Matter of Doe v. State Univ. of N.Y. Coll. at Cortland
This text of 2024 NY Slip Op 01965 (Matter of Doe v. State Univ. of N.Y. Coll. at Cortland) is published on Counsel Stack Legal Research, covering Appellate Division of the Supreme Court of the State of New York primary law. Counsel Stack provides free access to over 12 million legal documents including statutes, case law, regulations, and constitutions.
Opinion
| Matter of Doe v State Univ. of N.Y. Coll. at Cortland |
| 2024 NY Slip Op 01965 |
| Decided on April 11, 2024 |
| Appellate Division, Third Department |
| Published by New York State Law Reporting Bureau pursuant to Judiciary Law § 431. |
| This opinion is uncorrected and subject to revision before publication in the Official Reports. |
Decided and Entered:April 11, 2024
CV-23-0480
v
State University of New York College at Cortland, Respondent.
Calendar Date:February 20, 2024
Before:Garry, P.J., Egan Jr., Clark, Pritzker and Mackey, JJ.
Pattison, Sampson, Ginsberg & Griffin, PLLC, Troy (Rhiannon I. Gifford of counsel), for petitioner.
Letitia James, Attorney General, Albany (Douglas E. Wagner of counsel), for respondent.
Pritzker, J.
Proceeding pursuant to CPLR article 78 (transferred to this Court by order of the Supreme Court, entered in Cortland County) to review a determination of respondent finding petitioner guilty of sexual misconduct in violation of respondent's code of conduct.
In February 2022, petitioner, a student at respondent, engaged in sexual conduct with a female student (hereinafter the reporting individual). Thereafter, the reporting individual filed a formal complaint with respondent's Title IX office (see 34 CFR 106.2) alleging that some of the sexual conduct was not consensual. Respondent's Title IX coordinator sent petitioner a notice informing him that an investigation was being conducted in relation to the complaint. After the investigation, it was determined that the evidence presented was sufficient to warrant a formal hearing. Respondent issued a charge letter to petitioner in which he was charged with three violations of respondent's Code of Student Conduct (hereinafter the student code) which prohibits sexual assault— namely, one charge of nonconsensual sexual penetration (hereinafter charge 1) and two charges of nonconsensual sexual touching — one based upon petitioner allegedly slapping the reporting individual's buttocks (hereinafter charge 2), and the second based upon petitioner allegedly rubbing his penis on her body (hereinafter charge 3). After the hearing, the Title IX Hearing Officer found petitioner to be in violation of the student code on all three charges and determined that disciplinary dismissal was appropriate based on the nature of the offense. The Hearing Officer's decision was upheld by respondent's Title IX Appeals Committee on administrative appeal. Petitioner thereafter commenced this CPLR article 78 proceeding and the matter was transferred to this Court (see CPLR 7804 [g]).
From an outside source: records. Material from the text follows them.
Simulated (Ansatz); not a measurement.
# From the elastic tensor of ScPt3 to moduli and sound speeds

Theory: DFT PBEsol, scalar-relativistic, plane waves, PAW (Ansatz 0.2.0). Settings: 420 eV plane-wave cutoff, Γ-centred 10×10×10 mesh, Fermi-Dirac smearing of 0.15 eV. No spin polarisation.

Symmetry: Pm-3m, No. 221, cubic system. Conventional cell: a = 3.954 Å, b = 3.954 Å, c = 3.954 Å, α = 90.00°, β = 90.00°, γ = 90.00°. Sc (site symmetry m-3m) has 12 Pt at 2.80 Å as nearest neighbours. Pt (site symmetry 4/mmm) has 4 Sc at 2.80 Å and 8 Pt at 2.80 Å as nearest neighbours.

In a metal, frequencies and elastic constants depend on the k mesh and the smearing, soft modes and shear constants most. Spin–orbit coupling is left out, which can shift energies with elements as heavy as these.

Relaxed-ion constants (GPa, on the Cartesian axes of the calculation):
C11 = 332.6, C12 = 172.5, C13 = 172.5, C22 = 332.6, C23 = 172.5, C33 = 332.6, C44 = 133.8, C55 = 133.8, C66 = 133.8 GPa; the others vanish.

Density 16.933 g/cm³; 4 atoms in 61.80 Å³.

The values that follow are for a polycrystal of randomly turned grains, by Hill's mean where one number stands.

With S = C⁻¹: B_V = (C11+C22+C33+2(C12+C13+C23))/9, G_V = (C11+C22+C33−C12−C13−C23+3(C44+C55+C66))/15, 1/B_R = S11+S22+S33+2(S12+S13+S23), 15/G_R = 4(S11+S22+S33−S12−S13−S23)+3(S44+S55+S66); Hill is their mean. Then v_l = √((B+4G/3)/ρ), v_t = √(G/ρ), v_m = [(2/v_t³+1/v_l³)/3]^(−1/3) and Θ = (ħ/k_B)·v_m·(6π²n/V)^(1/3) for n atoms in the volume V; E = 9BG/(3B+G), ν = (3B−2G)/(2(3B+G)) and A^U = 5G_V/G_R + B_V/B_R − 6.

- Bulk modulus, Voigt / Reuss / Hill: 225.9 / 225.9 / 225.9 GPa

Petitioner contends that the determination should be annulled because it is not supported by substantial evidence.[FN1] "The determination that [the] petitioner committed the violations will be upheld if they are supported by substantial evidence in the record" (Matter of Weber v State Univ. of N.Y., Coll. at Cortland, 150 AD3d 1429, 1430 [3d Dept 2017] [citations omitted]). "Substantial evidence is a minimal standard that demands only that a given inference is reasonable and plausible, not necessarily the most probable" (Alexander M. v Cleary, 205 AD3d 1073, 1075 [3d Dept 2022] [internal quotations marks, brackets, ellipsis and citations omitted]). "Where substantial evidence exists, [this Court] may not substitute its judgment for that of [respondent's hearing officer], even if [this Court] would have decided the matter differently" (Haug v State Univ. of N.Y. at Potsdam, 32 NY3d 1044, 1046 [2018] [citations omitted]). The student code defines "[s]exual assault" as "a physical sexual act or acts committed against another person without consent." The student code, as well as the Enough is Enough Law (see L 2015, ch 76), defines affirmative consent as "a [*2]knowing, voluntary, and mutual decision among all participants to engage in sexual activity. Consent can be given by words or actions, as long as those words or actions create clear permission regarding willingness to engage in the sexual activity. Silence or lack of resistance, in and of itself, does not demonstrate consent" (see also Education Law § 6441 [1]). Further, the student code states that not only may "consent . . . be initially given but withdrawn at any time" but also that "[c]onsent to any sexual act or prior consensual sexual activity between or with any party does not necessarily constitute consent to any other sexual act" (see also Education Law § 6441 [2] [a], [c]).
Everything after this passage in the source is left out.